“Cow in Blackheath?” said one black cab driver to the other standing beside him.

“Cow”, I replied. “C-A-U” “Ohhhh Cow!” they said to each other.

Pronunciation is just about the only problem with CAU, the Argentinian steakhouse facing the 'Heath.

The interior design is along the same vein as CAU’s more established restaurants at Kingston and Wimbledon.

There’s a swish modern feel to it with pretend grass on the ceiling and pictures of clouds plastered all over the walls.

It’s like being a happy cow on mind altering drugs, unaware you could be about to eat yourself.

Interior image for CAU at Blackheath

Expense hasn’t been spared on the layout with swivel chairs proving ultra comfortable.

The surroundings work perfectly with the spacious heath beyond the window - on this afternoon sadly obscured by screaming kids on funfair rides.

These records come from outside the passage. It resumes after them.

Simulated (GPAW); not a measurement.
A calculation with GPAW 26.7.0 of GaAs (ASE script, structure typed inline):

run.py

Perhaps another downside was having to squeeze past buggies containing better behaved children, being mollycoddled by financial services-working dads and stay-at-home mums but that's the scene just about everywhere in Blackheath - bar O’Neill’s - right now.

CAU at Blackheath

A tenderly cooked salt and pepper squid (£5.95) came first, served with chilli and spring onion and a sweet chipotle mayo sauce.

Being a Sunday the roast beef main was the obvious choice. At £15 it comes with Yorkshire pudding, roast carrots, roast potatoes cooked in beef fat, red wine gravy and - slightly left-field - onion rings.

Warming, comforting and the beef was delicious, while the fruits smoothies gave a much needed health boost.

For a final extravagance, a chocolate brownie (£5.95) served with toasted marshmallows and vanilla ice cream is a not to be missed dessert and churros (£4.95) - Argentinian doughnuts - are a temptation too much, dusted with cinnamon and served with dulche de leche.